CAMPAIGN 2012

Misleading New Romney Ad Casts Obama, Chrysler, GM as Bad for Auto Jobs

The new Ohio radio spot creates the same erroneous impressions as a TV ad that's been knocked down by Chrysler, fact-checkers, and editorial boards.

Updated: October 30, 2012 | 6:11 p.m.
October 30, 2012 | 4:43 p.m.

The Romney campaign is running a new radio ad in Ohio that leaves impressions about auto jobs in the United States and China that fact-checkers, Chrysler and GM say are wrong.

The campaign has spent $100,000 to run the new 60-second radio spot in Toledo and $124,000 to run it in Dayton, according to a Democrat familiar with the ad buys. 

It begins, "Barack Obama says he saved the auto industry.  But for who?  Ohio or China?  Under President Obama, GM cut 15,000 American jobs, but they are planning to double the number of cars built in China, which means  15,000 more jobs for China."

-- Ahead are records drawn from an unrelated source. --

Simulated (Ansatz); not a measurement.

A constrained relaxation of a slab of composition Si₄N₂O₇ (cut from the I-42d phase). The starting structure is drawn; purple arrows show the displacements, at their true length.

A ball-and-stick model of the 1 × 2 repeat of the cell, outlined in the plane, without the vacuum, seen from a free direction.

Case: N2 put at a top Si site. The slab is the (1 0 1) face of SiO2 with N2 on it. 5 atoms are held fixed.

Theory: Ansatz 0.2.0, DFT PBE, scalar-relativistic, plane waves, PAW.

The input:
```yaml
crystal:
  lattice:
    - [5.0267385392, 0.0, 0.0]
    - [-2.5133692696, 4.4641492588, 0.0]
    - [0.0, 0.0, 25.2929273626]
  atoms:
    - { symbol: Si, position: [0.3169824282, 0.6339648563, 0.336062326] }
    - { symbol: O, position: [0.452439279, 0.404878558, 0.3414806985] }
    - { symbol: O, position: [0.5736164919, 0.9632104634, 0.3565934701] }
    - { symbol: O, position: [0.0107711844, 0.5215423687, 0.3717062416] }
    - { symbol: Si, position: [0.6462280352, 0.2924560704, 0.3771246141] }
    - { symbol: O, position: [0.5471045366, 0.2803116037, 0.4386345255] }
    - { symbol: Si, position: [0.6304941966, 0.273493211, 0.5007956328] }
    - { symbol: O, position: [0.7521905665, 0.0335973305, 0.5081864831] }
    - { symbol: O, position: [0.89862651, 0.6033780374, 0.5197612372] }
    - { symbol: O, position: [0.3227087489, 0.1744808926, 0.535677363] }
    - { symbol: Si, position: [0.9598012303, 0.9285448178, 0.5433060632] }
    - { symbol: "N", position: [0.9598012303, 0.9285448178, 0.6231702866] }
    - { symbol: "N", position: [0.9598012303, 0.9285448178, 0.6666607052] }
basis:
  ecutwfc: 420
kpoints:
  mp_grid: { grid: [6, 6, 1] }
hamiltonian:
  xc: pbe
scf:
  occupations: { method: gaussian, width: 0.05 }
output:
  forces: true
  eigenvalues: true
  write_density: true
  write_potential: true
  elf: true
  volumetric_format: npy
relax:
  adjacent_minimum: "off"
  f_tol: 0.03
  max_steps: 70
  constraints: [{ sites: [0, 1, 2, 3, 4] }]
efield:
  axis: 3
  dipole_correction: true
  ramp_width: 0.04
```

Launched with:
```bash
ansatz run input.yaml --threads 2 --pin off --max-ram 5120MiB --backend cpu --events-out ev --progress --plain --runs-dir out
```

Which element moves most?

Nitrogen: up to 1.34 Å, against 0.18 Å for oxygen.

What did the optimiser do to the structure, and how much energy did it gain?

The company did in fact shed about that many American jobs during Obama's tenure, but most of the losses came before the administration's rescue of the auto industry.

"We've clearly entered some parallel universe during these last few days,” GM spokesman Greg Martin told The Detroit Free Press on Tuesday. “No amount of campaign politics at its cynical worst will diminish our record of creating jobs in the U.S. and repatriating profits back to this country.”

The ad goes on to say, “Chrysler is starting to build cars in, you guessed it, China. What happened to the promises made to autoworkers in Toledo and throughout Ohio? The same hard-working men and women who were told that Obama’s auto bailout would help them.”

The statement about Chrysler’s planned operation in China echoes a similar television ad the campaign is running in Ohio that earned “Four Pinocchios” from The Washington Post’s fact-checker and a “Pants on Fire” rating from PolitiFact for implying that the President Obama's handling of Chrysler has hurt American autoworkers.

Romney erroneously stated at a rally in Ohio last Thursday that Chrysler, which owns Jeep, “is thinking of moving all production to China.” In fact, Chrysler may expand Jeep manufacturing to China to supply the Chinese market, but has reiterated several times that it is not cutting any production in the United States.

While the statements made in both the radio and television spots are factually correct, they create the impression that Obama has hurt the auto industry when in fact the consensus is that he saved it.They also suggest that Chrysler is moving American jobs to China — an implication that Chrysler has repeatedly said is false.

“Jeep assembly lines will remain in operation in the United States and will constitute the backbone of the brand,” Chrysler’s CEO wrote in a letter published Tuesday by The Detroit News. “It is inaccurate to suggest anything different.”

The radio spot also states, “Mitt Romney grew up in the auto industry. Maybe that’s why The Detroit News endorsed him, saying ‘Romney understands the industry and will shield it from regulators who never tire of churning out new layers of mandates.’ ”

What the spot doesn’t mention: The conservative newspaper’s endorsement of Romney goes out of its way to praise Obama’s handling of the bailout, and criticizes Romney’s “wrong-headedness” on the issue, before going on to state that Romney would be a better friend to the industry going forward.

The News isn't Romney's only fan in Detroit. Former Chrysler chairman Lee Iacocca, along with the company's former president, Hal Sperlich, endorsed  the Republican challenger in a blog post circulated by the Romney campaign on Tuesday.

"Unfortunately, in the absence of a record or a plan to restore the strength of our nation’s economy, President Obama has resorted to misleading attacks about Romney’s commitment to the automotive industry," the two men write. "But if there’s anyone who wants to see American car companies thrive and succeed, it’s Mitt Romney."

The tagline of Romney's new radio ad portrays him as the champion of an industry vital to a state he needs to win to reach the White House: “Mitt Romney — he’ll stand up for the auto industry. In Ohio, not China."